AT WHAT POINT IN TIME SHOULD THE MEASURED MILE BEGIN?
Figure No. 1 below shows the original Measured Mile graphic, wherein the “measured mile” starts at Point A, three months into the work after 30% progress has been achieved very inefficiently. Holloway Consulting’s experience as a construction labor productivity expert has shown that the methodology described in the original 1986 article and employed unsuccessfully on many occasions thereafter is deeply flawed, because virtually all of the inefficient man-hours incurred prior to the start of the measured mile would be non-compensable and fall to the contractor’s account.
Original Measured Mile – Figure No. 1
As shown in Figure No. 2 below, a more reasonable approach for a construction labor productivity expert would be to first establish a defensible measured mile or rate of labor performance or labor productivity. That rate of performance should then be started at 0,0 point on the X-Y axis of the chart and projected forward to the substantial completion of the work. The Measured Mile analysis should then reflect the fundamental premise of this construction labor productivity analysis method — the work at issue could have been completed at the rate of production upon which the “mile” is based, without unreasonably penalizing the construction contractor for the consequences of “when” the mile started and ended.

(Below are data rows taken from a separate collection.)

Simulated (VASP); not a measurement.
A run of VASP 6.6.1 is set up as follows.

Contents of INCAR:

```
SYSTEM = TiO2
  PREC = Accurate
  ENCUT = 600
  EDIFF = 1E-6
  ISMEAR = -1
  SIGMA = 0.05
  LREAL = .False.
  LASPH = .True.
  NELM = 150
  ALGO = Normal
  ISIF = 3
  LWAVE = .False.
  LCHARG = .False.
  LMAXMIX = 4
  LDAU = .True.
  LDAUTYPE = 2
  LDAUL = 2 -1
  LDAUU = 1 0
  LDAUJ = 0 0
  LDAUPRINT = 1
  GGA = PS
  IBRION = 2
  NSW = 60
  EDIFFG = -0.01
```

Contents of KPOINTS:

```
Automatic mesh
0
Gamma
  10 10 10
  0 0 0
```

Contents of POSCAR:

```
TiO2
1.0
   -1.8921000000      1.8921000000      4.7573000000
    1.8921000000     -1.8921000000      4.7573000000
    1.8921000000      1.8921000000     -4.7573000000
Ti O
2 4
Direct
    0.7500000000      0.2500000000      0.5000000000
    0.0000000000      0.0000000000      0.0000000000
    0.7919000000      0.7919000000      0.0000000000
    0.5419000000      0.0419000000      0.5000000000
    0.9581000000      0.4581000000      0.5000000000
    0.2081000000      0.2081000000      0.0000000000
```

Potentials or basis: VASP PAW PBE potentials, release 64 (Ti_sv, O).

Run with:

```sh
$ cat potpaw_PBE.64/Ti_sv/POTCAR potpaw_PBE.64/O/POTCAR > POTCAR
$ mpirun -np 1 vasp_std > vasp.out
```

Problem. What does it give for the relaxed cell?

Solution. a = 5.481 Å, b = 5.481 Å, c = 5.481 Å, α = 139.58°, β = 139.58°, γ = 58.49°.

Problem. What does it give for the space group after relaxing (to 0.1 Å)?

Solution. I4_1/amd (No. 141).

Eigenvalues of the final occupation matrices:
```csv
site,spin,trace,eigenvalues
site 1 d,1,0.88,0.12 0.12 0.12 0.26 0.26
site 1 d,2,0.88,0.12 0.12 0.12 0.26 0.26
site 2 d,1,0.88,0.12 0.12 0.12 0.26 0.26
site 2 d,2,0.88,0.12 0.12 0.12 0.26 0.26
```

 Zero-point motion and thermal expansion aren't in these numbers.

Revised Measured Mile – Figure No. 2
The original 1986 article by Dwight Zink also proposed that the first and last 10% of the work, “are not valid because they are build-up and tail-out and are not representative of expected or average sustained costs.” While this statement may have represented the original author’s opinion, experience on over $20 billion of construction indicates that there is no analytical basis for these percentages. Many experts are in agreement that build-up and tail-out often occurs, but their rates and durations vary from project to project.